How I Rehearse

I don't have a set way of working on a piece; I hope that I never do. At the first day of work, you just start with the first sentence of the piece and away you go. I personally like to work on a piece in sections. You watch what the actor is doing. And you say, 'You know, when you did that, that was great, let's remember that." It's like having a discussion with someone about the piece.

You don't want to go through the whole piece the first day; it's too exhausting. Since for the most part, most solo writer-performers have said these words a hundred times while writing it, I don't think it's necessary to sit at a table and discover the text. I have to say that on all the pieces that I've worked on, the writing, doing, honing, and developing of it all seem to happen at the same time.

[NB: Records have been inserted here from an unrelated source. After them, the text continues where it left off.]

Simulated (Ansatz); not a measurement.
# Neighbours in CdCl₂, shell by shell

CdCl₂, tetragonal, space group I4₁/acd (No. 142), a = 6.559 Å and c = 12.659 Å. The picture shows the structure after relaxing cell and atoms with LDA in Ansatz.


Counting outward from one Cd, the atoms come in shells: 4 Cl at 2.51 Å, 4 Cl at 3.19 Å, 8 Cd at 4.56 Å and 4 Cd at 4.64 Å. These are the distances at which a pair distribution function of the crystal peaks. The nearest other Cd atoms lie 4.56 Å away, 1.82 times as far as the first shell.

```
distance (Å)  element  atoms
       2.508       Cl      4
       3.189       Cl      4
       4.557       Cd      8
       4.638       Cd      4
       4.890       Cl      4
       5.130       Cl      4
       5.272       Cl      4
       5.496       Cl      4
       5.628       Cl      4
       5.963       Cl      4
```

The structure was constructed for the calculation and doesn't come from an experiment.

How do you know when the piece is ready? When it has a great beginning, middle, and end, and I'm not falling asleep at any point. I want to be engaged, moved, from moment to moment. If I'm not, then something isn't working yet. Little by little, you bring people in (whose opinion you trust) and you get their input. You can gauge what's working and what's not by just having a couple of smart friends come by and watch the piece.

The wonderful thing is that every time a writer-actor brings you something new, you start fresh. You have a new world to explore. I try to find out how I can go there with them, to illuminate it. I think you really have to be pretty brave to trust the words, let the words do the job.